My practice is based in portraiture. For me, the portrait is not only a representation of the subject, but it is also a reflection of myself. The need to express myself has always been very acute in me. Coming from a large family and having suffered from acute shyness most of my life, my art became the best avenue, and the human face the most accessable subject through which I could communicate and express what I was feeling inside. I could read a face, the muscular arrangement that conveys the owners personality and thoughts and the subtle alterations which change the expression, revealing the new thoughts within.

As I have gone through college, I have found more freedom to express myself through colour, materials and also through scale. Over the last two years I experienced great personal difficulties and found that my work needed to become 'louder' for it to be a more realistic representation of my emotional condition hence the shift to the bright colours which were dominent over the period.
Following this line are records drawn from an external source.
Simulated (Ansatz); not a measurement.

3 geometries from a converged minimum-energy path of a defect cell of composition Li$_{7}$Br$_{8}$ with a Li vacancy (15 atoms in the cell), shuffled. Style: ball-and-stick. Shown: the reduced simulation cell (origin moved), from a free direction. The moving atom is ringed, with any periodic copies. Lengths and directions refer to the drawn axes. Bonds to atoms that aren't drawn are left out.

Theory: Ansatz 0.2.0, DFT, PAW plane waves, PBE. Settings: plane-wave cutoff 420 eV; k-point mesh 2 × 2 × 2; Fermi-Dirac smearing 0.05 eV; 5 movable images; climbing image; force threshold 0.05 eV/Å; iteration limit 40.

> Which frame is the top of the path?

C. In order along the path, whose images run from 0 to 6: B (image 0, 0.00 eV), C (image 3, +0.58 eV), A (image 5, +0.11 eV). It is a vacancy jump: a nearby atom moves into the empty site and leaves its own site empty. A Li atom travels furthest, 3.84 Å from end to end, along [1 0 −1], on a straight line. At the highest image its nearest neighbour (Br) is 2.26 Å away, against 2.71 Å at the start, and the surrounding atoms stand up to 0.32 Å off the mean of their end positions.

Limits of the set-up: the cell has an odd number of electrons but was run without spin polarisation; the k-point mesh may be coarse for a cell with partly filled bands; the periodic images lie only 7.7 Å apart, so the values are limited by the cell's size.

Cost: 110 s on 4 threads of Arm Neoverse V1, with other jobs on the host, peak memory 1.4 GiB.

My works are intense expressions of myself and I hope to engage the viewer directly through them. Achieving a 'likeness' is not my main concern, rather it is my intention to portray the sitters character and personality while revealing myself and my emotions at the same time. My preferred approach is to work directly from life, but I also employ combinations of photographs and memory to inform my work. I illuminate my subjects in a variety of ways to communicate different moods and tensions.

My work references the painting of historical artists that includes Rembrandt, Caravaggio and Reubens, and from a contemporary perspective, the work of Ewan Uglow, Jenny Saville, Frank Auerbach, Glenn Brown, and Lucien Freud.